Tchaikovsky was miserable composing the score. Marius Petipa fell ill while choreographing it, bowing out mid-rehearsal. Antonietta Dell'Era, the first Sugar Plum Fairy in 1892, was described as a "heavy, large, unpretty, ungraceful dancer." And reviews were dismal: " 'Nutcracker' can in no event be called a ballet," one critic opined after its premiere in St. Petersburg, Russia. "It does not comply with even one of the demands made of a ballet." Another wrote: "The production of such 'spectacles' . . . is an insult . . . and may soon easily lead to the ruin of the ballet." Ouch.
Yet, year after year, "The Nutcracker" persists. It has become an ever-popular staple of the American holiday season and a cash cow for ballet schools and companies large and small. But many people, even a few who spend their days in pink tights and satin slippers, can't wait for the new year, when the Sugar Plum tutu, the candy canes and the gnarly mouse heads can be packed away.
Come Halloween, Septime Webre gets a heavy feeling in the pit of his stomach. "Hearing that music on all the commercials and in every mall in America does leave one with the feeling of too much recycled fruitcake and store-bought eggnog," says the artistic director of the Washington Ballet, which produces the region's premier "Nutcracker" at the Warner Theatre every year.
Nancie Woods, artistic director of Arlington's Center Dance Company, grew up in England, where the holiday ballet isn't the staple it has become on these shores. But as a dancer in the Delta Festival Ballet's "Nutcracker," she says she hated two- and three-show days, when she would have to warm up again and again, often between the break between the two acts. "That," she says, "was a real pain."
Washington Ballet dancer Morgann Frederick says she can't stand the snow scene. "I dance the entire pas de deux and a few solos while this snow is coming down," she says. "If you open your mouth at all, snow actually gets in your mouth, in your throat, on your eyes, in your nose. It sticks to your eyelashes. By the end you can't breathe and can't see. The snow is everywhere. And we still have to look beautiful and regal."

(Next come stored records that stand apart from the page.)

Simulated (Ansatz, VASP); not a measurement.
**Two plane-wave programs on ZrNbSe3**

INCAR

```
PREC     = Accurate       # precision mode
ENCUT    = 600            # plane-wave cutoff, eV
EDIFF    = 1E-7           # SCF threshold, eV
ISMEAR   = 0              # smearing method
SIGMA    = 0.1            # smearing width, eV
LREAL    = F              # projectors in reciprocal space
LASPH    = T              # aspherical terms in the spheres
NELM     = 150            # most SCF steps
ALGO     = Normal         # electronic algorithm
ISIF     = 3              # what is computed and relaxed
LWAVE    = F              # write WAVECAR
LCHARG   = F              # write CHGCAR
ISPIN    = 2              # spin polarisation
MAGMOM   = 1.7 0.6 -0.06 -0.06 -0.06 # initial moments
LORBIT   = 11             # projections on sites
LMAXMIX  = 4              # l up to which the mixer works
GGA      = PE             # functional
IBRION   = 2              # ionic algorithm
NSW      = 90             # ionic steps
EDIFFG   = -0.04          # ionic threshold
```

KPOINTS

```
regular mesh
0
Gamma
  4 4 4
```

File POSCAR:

Washington Ballet apprentice Corey Landolt saw his first "Nutcracker" when he was 5. He loved it so much he begged his mother for dance lessons. The next year he was a soldier and Fritz, the mischievous brother. "The thing that drives me nuts is I've now done 'Nutcracker' every year since I was 6 years old, and I'm now 21." Get used to it, ballet directors might say with a laugh, a dancer who has spent 15 years in "The Nutcracker" is just getting started.